Jump to content

How Have Some Girls Bin Tricked By Muslims


Recommended Posts

Its not just the girls fault we got to look as ourselves as Sikhs and a community. Maybe a girl is venerable and that's why she gets groomed, but you got to look at to why she is venerable to in just a state that she is easily groomed.

Its partly the girls issue that she is ignorant and may be doesn't care about Sikhi etc and wants the 'bollywood love story' that society has programmed into us. Its partly parents issue of not teaching children at a young age the values of Sikhi and the dangers of certain communities.

Boys have to look at themselves as well. To get to the point you see apnay drinking hot headed etc drunk fooling around themselves, also gambling now running up debts, drugs. I might have portrayed the worse kinds but girls wouldn't want to end up with half the guys that are out there so when some 'prince charming' comes along with all the right words then she falls for it.

Sikhs have an issue where we are very reactive and act when its too late. We seem to ignore things until it blows up in our face and then decide to do something when its too late. We stop interfaith marriages at Gurdwaras yes its good that we are doing something, but we should prevent this from happening from the start.

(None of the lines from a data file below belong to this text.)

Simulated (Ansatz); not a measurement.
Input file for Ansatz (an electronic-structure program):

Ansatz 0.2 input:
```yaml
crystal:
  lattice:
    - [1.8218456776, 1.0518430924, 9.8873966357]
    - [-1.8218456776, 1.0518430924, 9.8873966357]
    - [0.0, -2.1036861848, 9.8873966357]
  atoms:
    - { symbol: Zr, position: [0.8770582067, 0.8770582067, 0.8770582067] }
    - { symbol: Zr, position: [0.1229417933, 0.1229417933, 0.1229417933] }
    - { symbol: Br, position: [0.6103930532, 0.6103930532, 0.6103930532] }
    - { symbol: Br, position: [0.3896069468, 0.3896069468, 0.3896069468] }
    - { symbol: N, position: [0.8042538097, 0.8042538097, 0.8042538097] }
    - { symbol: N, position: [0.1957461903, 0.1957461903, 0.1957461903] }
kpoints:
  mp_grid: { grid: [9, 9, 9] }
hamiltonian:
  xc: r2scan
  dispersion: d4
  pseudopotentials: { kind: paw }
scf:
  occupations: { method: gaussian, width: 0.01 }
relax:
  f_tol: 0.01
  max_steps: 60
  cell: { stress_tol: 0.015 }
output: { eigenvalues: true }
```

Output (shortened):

Its all about being pro active. SAS are doing a great job with this but we all as a society have to do more.

Pul Chuk Maff

  • Like 1
Link to post
Share on other sites

oh wow! This is like one trillionth times I have seen the SAME topic being posted here.

Why are we soooooooooooooooooooooooooooo obsessed with Muslims?

I have started to believe that many of us are really inspired, impressed, and/or jealous by Muslims. There is no other way to explain the regularity by which threads about Muslims get posted here. Its an obsession.

I've been watching this forum for over a year now

The issues from their side are apparent, and to deny them would be devious. However, peering closer to home at what we as Sikhs can do to rectify those issues isn't something that many of us are prepared to do.

Link to post
Share on other sites

Alot of it is <banned word filter activated> for tat when it comes to this "trickery". I mean I know of some circumstances from last year when a group of 5 Sikh girls out on a night out were tricked by one Muslim man.

They went to a magic show and the magician was Eanasul Fateh, who happens to be a Muslim. He did this one trick that involves pulling a rabbit out of a hat. The poor girls didn't see it coming and to this day have no idea how the trick was done. They were well and truly tricked by this Muslim man and things like this leave an emotional scar.

However, I have to say, it happens just as bad the other way round. I personally know of some circumstances from a few months ago when a whole family of Pakistanis, including a dozen females, came down to London for the weekend to celebrate their parent's anniversary. They managed to get tickets for the Royal Variety Performance. There was a magician in the line up, none other than our own famous Magic Singh. Magic Singh did this trick involving a chainsaw, a monkey and a pair of gloves. He tricked the Muslim family well and good and to this day they just can't figure how he did it. And, don't forget, there were at least a dozen females among that family group.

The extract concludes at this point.